A group of 175 legal scholars and attorneys specializing in international law have urged President Donald Trump to rescind his authorization of sanctions and visa denials for International Criminal Court staff members investigating war crimes in Afghanistan, including those allegedly committed by U.S. forces.
In a statement sent to the White House on Friday and released Monday, the lawyers said that sanctioning prosecutors and investigators of alleged war crimes, rather than perpetrators, is "wrong in principle, contrary to American values, and prejudicial to U.S. national security."
"Seeking to intimidate investigators and punish prosecutors perverts the purpose and undermines the legitimacy of sanctions," they wrote.
The statement, which comes amid news that Russia offered the Taliban bounties to kill coalition troops in Afghanistan, was signed by former ambassadors, assistant secretaries of states for human rights, prosecutors and judges at war crimes tribunals held in other countries.

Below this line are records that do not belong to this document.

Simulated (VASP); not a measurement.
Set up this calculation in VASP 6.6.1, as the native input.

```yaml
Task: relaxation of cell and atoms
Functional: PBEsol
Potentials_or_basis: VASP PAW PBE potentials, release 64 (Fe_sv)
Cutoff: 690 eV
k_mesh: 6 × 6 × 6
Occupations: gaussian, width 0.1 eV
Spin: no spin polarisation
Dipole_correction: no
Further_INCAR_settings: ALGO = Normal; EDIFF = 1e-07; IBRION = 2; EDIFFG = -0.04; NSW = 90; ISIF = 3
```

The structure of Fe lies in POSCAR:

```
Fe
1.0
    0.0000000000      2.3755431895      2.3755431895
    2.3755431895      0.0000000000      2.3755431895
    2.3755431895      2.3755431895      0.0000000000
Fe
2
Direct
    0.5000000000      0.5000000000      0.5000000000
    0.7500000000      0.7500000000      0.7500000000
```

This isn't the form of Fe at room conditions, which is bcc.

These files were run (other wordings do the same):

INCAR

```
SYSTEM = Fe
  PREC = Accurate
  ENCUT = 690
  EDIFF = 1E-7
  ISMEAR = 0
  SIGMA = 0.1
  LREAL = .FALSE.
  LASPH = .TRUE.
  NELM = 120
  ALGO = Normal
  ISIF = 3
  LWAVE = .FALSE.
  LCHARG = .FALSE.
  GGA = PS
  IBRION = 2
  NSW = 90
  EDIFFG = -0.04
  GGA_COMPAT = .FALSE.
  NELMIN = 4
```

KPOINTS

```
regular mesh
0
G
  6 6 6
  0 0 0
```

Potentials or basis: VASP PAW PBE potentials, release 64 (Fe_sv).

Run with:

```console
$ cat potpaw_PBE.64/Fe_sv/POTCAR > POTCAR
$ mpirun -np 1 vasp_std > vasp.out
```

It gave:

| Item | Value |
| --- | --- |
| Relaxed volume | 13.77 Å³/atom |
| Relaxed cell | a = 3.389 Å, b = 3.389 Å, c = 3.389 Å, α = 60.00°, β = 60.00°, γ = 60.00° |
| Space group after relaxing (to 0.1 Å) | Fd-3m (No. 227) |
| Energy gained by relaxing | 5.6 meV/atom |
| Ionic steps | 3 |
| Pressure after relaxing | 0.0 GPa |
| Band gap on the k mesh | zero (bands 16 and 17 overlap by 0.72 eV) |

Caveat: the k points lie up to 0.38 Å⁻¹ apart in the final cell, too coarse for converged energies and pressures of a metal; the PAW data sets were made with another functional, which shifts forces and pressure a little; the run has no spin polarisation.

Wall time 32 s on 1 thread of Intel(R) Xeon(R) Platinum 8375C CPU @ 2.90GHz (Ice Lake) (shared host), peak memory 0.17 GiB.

Among the signatories is Ben Ferencz, the last surviving U.S. prosecutor of Nazis at Nuremberg. Now 100 years old, Ferencz was the lead prosecutor in the Einsatzgruppen case, which involved roving killing squads during World War II.
Though successive U.S. administrations have considered the International Criminal Court an attack on U.S. sovereignty, the dispute over the court has come to a head in the two years since it announced an inquiry into allegations of crimes against humanity by U.S. forces in Afghanistan in 2003 an 2004 and at secret CIA "black sites," interrogation facilities in Poland, Romania and Lithuania.
The International Criminal Court investigation encompasses alleged crimes by all sides, including Afghan security forces and the Taliban, as well as a small number of U.S. personnel.
Last year, Secretary of State Mike Pompeo revoked the visa of the court's chief prosecutor, Fatou Bensouda, when she announced plans to pursue investigations into what happened, and threatened to revoke visas for other court officials investigating the actions of U.S. citizens.
An International Criminal Court appeals panel approved the investigation on June 5. Less than a week later, Trump signed an executive order authorizing the sanctions, and Pompeo signaled a sustained U.S. campaign against the court would begin in upcoming weeks.
"We cannot, we will not stand by as our people are threatened by a kangaroo court," Pompeo said, standing at a State Department podium alongside Attorney General William Barr, Defense Secretary Mark Esper and Robert O'Brien, the national security adviser.
The International Criminal Court in the Netherlands has been controversial since it was created by the Rome Statute of 1998. Though the Clinton administration favored the treaty, it has never been submitted to the Senate for ratification. So the United States has never joined the 123 countries, including many democracies and U.S. allies, in recognizing its jurisdiction over atrocities committed during war time.